In addition to the courses below, I occasionally teach courses in the sociology of science, science and technology policy, social networks, and creativity and innovation.

INTEG 440: “Big Data” and Social Science

We are living in an age where digital information is being produced at an unprecedented rate. This explosion of digital data has the potential to revolutionize the way we learn about the world, and how we conduct research related to urgent social and political problems. This course focuses primarily on the knowledge and skills necessary for doing high-quality research with digital data. The course is divided into four core sections: (1) a research-oriented introduction to the programming language Python, (2) collecting, cleaning, and combining digital datasets, (3) analyzing digital datasets using tools from machine learning, text analysis, and social network analysis, and (4) privacy and confidentiality. There will be an emphasis on good research design throughout the course. Previous courses in research methods and / or statistics are an asset, but are not required. I assume no previous knowledge or experience of computer programming.

Course Syllabus

INTEG 340: Research Design & Methods

This course provides an introduction to empirical research design and methods with a focus on applications in the social sciences and related fields. You will learn about core issues in research design (e.g. sampling) that transcend specific approaches, and about a variety of techniques for collecting and analyzing quantitative and qualitative data. The course will cover both abstract and practical issues related to methodology and decision making in empirical research. You will have the opportunity to develop and workshop proposals that you may wish to pursue in your senior honors thesis. By the end of the course you will be a more informed consumer and have a basic set of skills for designing and implementing your own empirical research projects. Most importantly, you will have a foundation for future learning about research design and methods.

Course Syllabus

INTEG 120: The Art & Science of Learning

There are three sets of related learning objectives in this course. First, you will be introduced to state-of-the-art scientific research on learning and cognitive adaptability, and you will begin using this research to become more intentional learners and knowledge integrators. Second, you will learn about how the mind processes information, and will begin developing new habits to facilitate clear and critical thinking in complex, messy, and stressful circumstances. Finally, you will learn how to see the social networks you are embedded in, and how they shape what you think, know, and do. You will use this knowledge to identify opportunities and develop strategies for learning, and for the integration and synthesis of different types of knowledge.

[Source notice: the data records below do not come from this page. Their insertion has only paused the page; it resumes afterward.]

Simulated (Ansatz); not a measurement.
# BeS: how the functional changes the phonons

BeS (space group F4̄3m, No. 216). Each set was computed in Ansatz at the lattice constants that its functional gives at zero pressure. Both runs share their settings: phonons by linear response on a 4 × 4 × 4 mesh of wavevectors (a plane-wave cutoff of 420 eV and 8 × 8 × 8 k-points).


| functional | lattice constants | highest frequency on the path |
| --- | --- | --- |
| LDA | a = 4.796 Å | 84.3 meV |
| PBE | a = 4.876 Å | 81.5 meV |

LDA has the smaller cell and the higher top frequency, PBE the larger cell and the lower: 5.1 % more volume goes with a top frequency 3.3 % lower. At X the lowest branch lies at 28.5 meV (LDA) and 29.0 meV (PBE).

INTEG 420 A/B: Senior Honours Project

The Senior Research Project is the two-term culmination of the Knowledge Integration degree. It provides you with the opportunity to engage in an original research or design project supervised by an expert (or experts) in your chosen field. Traditionally, INTEG 420 A (taken in the fall) is focused on designing your project, conducting literature reviews, applying for ethics clearance, and making serious progress on any empirical research (if your project requires empirical work). INTEG 420 B (taken in the winter) is focused on actually writing the actual thesis and disseminating the work through a conference paper and poster.

INTEG 441: Communicating with Data

Visualizing data is central to scientific research, and is increasingly prominent in science communication and journalism. This course provides an introduction to the history, principles, and techniques of data visualization and information design, with an emphasis on data used by social scientists, data scientists, and policy analysts. Students will learn how to create effective visualizations for a variety of different audiences and purposes, including making sense of new datasets and communicating evidence to others.

I assume that students in this class will have a minimal background in research methods (i.e. one undergraduate research methods class), but little to no programming experience. While some programming experience is advantageous, you will acquire the necessary skills in this course.